Every High-End Oscilloscope Reflects the Atomic-Level Precision of Copper Foil
Shenzhen, October 15, 2025 — From high-purity copper foil to rare metal sputtering targets, non-ferrous metals are providing the material foundation for China’s push toward self-sufficiency in advanced electronic equipment manufacturing.
At the 2025 Bay Area Semiconductor Industry Ecosystem Expo (BayChip Expo) held today in Shenzhen, Chinese technology company Wanliyan unveiled its next-generation ultra-high-speed real-time oscilloscope with a record-breaking 90 GHz bandwidth, reaching the forefront of global performance standards. The breakthrough establishes a new “China benchmark” in ultra-high-speed signal measurement for the global electronics and communications industry.
As one of the most critical instruments in scientific and industrial R&D, oscilloscopes — known as the “industrial eyes” — convert invisible electrical signals into visible waveforms. They are widely used in semiconductor development, 6G communication testing, optical communication calibration, and intelligent driving sensor validation. Wanliyan’s new oscilloscope, with its 90 GHz bandwidth capability, enables precise capture of high-frequency signal details, providing more reliable measurement support for frontier technological innovation.

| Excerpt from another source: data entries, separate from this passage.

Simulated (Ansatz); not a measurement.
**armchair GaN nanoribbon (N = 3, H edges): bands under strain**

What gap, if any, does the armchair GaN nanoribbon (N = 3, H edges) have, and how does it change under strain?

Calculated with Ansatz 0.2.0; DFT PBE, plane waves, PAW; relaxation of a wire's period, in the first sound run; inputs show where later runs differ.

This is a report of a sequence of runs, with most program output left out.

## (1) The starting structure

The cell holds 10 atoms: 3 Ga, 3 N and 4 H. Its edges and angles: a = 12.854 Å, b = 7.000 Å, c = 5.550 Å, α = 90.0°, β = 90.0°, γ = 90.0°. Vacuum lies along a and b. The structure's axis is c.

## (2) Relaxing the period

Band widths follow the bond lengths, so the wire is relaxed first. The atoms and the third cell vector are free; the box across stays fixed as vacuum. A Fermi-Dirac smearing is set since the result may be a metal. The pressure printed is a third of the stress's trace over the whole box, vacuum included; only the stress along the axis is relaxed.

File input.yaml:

This milestone is expected to accelerate advances in semiconductor process nodes, the commercialization of 6G communication, and the evolution of intelligent vehicle sensing systems — injecting new momentum into China’s high-end electronic information industry.
Copper Foil: The Hidden Enabler Behind Ultra-High-Frequency Performance
The development and mass production of 90 GHz oscilloscopes have imposed stricter requirements on copper foil materials — in terms of purity, surface roughness, and thermal stability:
1. Ultra-High Purity (≤0.1 ppm Impurities)
High-frequency signal transmission is extremely sensitive to metal purity. Copper foils used in oscilloscope substrates must reach 99.9999% (6N) purity to minimize lattice defects that cause signal scattering losses. Conventional electrolytic copper foils (99.8–99.9%) are no longer sufficient, requiring electronic-grade electrolytic or rolled copper foil refined through vacuum smelting and electro-purification.
2. Surface Roughness ≤0.3 μm
Due to the skin effect, current concentrates on the conductor surface at high frequencies. Oscilloscope-grade copper foil must achieve surface roughness ≤0.3 μm, compared to ~1.4 μm for standard electrolytic foil. Advanced “chromium-free passivation + nano-coating” processes are applied to reduce oxide layers to <5 nm, minimizing signal attenuation.
3. Thermal Stability and CTE Matching (≤20 ppm/°C)
Operating under extreme temperatures (–55 °C to 125 °C), copper foil must maintain dimensional and structural stability. Through alloying (with trace zirconium or nickel) and grain refinement, manufacturers ensure precise control of thermal expansion to prevent delamination or cracking.
Previously, 6N-grade high-purity copper foil relied heavily on imports. However, Chinese producers such as Jiangxi Copper and Nord Co. have achieved mass production of 6N copper foil with surface roughness reduced to 0.3 μm, entering Wanliyan’s supply chain. According to the China Nonferrous Metals Industry Association, domestic high-end copper foil accounted for 35% of the market in 2024, though materials above 7N purity still face technical challenges.
In summary, the 90 GHz oscilloscope breakthrough is not only a landmark in electronic measurement technology but also a material-level validation of China’s upstream copper foil industry — where atomic-scale precision defines the frontier of innovation.